Terraform Revisited

It's now been several months since our terraform based scaling system has needed any manual intervention.

A Recap

Among other things, we use terraform to scale CDN edge capacity, as well as custom compute instances for live video transcoding.

We use multiple cloud providers with overlapping locations and preferred data centers for each location.  The preference is based on a combination of factors including transit providers at the location, long term reliability and cost.  In most cases we use Linode, Vultr or Hetzner, although we are configured to work with additional providers.

Linode is generally our top choice, primarily because our data transfer is high and they pool all allocated transfer.  Linode's host instances are on 40G links, all VMs include a fair amount of data transfer (per hour/month) and the per-VM port speeds are also generous.

We do have issues with Linode, as CPU steal is sometimes high.  This is mostly an issue with their standard plans.  In the past, I've also been disappointed with the N Cal data center, due to both power problems and transit (at the time, mostly HE).

We have seen times when steal bumps up a bit, even on their dedicated CPU instances.  I suspect these are sold by the thread, not by the core so on very rare occasion you may end up on a host that is heavily loaded.

Commands to start and stop instances can be triggered by our clients, by our backend systems or through scheduling.  All of this is implemented through our own scripts.

Troubleshooting and Improvements

When we first started offering services that included live transcoding, we occasionally got complaints of video breakup, dropped frames, etc.  It didn't take long to confirm that this was caused by steal (oversold cpu).  Buying a larger plan doesn't work, as a single low performance core breaks things.  For most applications, slight inconsistencies in performance aren't a huge problem.  In the case of video transcoding, it makes a huge difference.

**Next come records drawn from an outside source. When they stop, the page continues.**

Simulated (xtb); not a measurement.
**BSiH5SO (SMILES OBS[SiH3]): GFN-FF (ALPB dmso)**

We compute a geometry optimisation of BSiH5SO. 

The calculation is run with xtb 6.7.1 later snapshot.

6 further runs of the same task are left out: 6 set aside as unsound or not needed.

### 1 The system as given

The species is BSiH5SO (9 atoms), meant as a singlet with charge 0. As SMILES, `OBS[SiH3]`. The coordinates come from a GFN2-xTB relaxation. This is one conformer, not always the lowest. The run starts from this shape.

When we first started doing this, Linode didn't offer 'Dedicated CPU' plans, either.

The first step was a simple warning.  I added a method in the provisioning scripts to run mpstat and send an alert to my devices through pushover if the steal rate at time of provisioning was too high (>1%).  That 1% steal has virtually no effect on a web server, but these aren't web servers.

The second step was returning an error code on the provisioning script if the steal was too high.  To prevent infinite loops (and large bills) I added a safeguard in our provisioning script that keeps a count of retries (that resets after a full success). The script also parses the output to determine which VM is failing.  In our case, there are often multiple VMs provisioning at any time.  After too many retries, it sends a high priority alert via pushover and prevents future attempts at running until a manual reset.  This made a huge difference in the amount of manual effort involved, but there were still occasions where after a few retries, it could not get a host with a clean CPU.

Failover

The final solution builds on the above, but adds a failover between plans and providers.  Our generated .tf files now add a comment line with json encoded data containing important metadata such as the provider used, datacenter, cpu/plan type and retry count.  Our wrapper parses the output from terraform apply and keeps track of which VMs failed due to CPU steal.  After terraform completes its operation, this information is used to run a failover function.  

We have an internal flow used to determine a failover plan.  Here's an example...

Initial configuration was for a standard 6 core linode instance.  On the first try, it spots CPU steal.  Regenerate the configuration, but with an 8 core dedicated (there is no 6 core standard).  There is still a failure (this is very rare), regenerate the configuration at Vultr.  There is still a failure (this hasn't happened in real world only in our simulated environment), try a different Vultr data center.